Elizabethd came up with the idea of writing about five special childhood memories. This was supposed to be on purplecoo but I got so carried away that I thought I had better move it here.
Being picked up from school by my grandmother on a Monday. In winter she would wear her fur coat which I thought was the most beautiful thing I had ever felt. I used to sit next to her on the bus and rub my cheek against the sleeve. Sometimes we would go into town to the toy shop. It was unutterably exciting to know that she would buy me something, unlike the occasions when we passed by with my mother who was always saying "We'll see". I used to hug the excitment to me as we walked up the street. I never asked for anything because it was best to just look longingly and wait for the glorious moment when she would say "Do you like that, love? Shall I buy it for you for a treat?" Looking back they would be little things. I don't imagine a lot of money was ever spent because there wasn't a lot but it was the precious sense of knowing that I would walk away with a tiny doll, a little wooden horse or best of all a kaleidoscope that made me all warm and glowy with excitement. And all without asking.
Making a den under the scrubby bush on the common land opposite our house with my brother and my friend Carol. We would gather long grass to make a bed and stones to define the doorway. We would make a pretend fire with sticks and crumpled cigarette packets and sit inside the bush convinced no one could see us. For days we would bring out sandwiches and watery orange cordial and eat every meal we could hidden under the leaves. When I first saw the place again having been away between the ages of eleven and nineteen I was astonished at how close the bush was to the road and at how small it was, even ten years on. I have a scar on my knee from falling out of it but it was hard to see how I could have got high enough up to fall for more than about two feet.

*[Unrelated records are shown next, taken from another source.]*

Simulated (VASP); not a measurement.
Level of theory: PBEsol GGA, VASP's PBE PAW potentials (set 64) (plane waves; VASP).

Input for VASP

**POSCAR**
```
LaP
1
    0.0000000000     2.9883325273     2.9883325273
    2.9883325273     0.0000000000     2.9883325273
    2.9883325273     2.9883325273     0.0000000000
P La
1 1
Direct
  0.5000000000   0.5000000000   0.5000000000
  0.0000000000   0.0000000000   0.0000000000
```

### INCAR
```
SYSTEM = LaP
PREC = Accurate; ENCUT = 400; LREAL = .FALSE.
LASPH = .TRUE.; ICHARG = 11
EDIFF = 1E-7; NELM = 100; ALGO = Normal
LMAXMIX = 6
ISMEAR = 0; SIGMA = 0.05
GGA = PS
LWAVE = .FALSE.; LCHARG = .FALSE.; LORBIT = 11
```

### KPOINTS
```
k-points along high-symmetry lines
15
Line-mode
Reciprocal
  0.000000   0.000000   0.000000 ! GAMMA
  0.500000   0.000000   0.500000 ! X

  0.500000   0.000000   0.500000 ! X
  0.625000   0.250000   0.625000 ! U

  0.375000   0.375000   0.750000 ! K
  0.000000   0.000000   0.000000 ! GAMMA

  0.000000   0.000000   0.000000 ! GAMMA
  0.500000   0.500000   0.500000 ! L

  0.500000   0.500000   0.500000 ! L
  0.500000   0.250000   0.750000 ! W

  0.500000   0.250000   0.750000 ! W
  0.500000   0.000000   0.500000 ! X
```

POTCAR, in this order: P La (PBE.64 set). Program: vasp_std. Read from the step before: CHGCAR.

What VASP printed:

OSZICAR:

Tending my little plot of garden at my Nana's house, decorating the edge with shells brought back from a cold and windy holiday in Scarborough. She planted some lily of the valley for me and let me have marigolds and love in a mist to put in a neat row behind the shells. She loved to garden. When I remember her I see her on her knees on her foam kneeler, pushing her hair back from her eyes. "How do you know which are weeds Nana?" I asked her once. "I don't know" she said, "I have just learnt from watching I suppose. Shall I teach you?" And she taught me to identify chickweed and dandelions and many that I still don't know the names of, after twenty years of gardening my own garden. I think my love of gardening started there wielding my own little trowel.
The utter excitement of going along to join the library by myself after school. I must have been about nine or ten. The library was a grand stone building and I had carefully brought along with me everything I needed to join. I spent ages ecstatic at the shelves, taking out books, making a pile, putting something back and adding to it and then carefully balanced the four books which the sign said you could take out at a time and carried them to the desk. The librarian slowly filled in my details and looked over her glasses at me. "You will have to come back for your cards." I couldn't understand. "You can't take any books out now," she said sharply. "You will have to come back next week to pick up your cards." I managed to get out of the big heavy wooden door before the tears came.
Poached eggs, perfectly cooked, on buttery toast, my favourite tea at Nana's, surpassed only by being allowed to stay up and watch The Black and White Minstrels.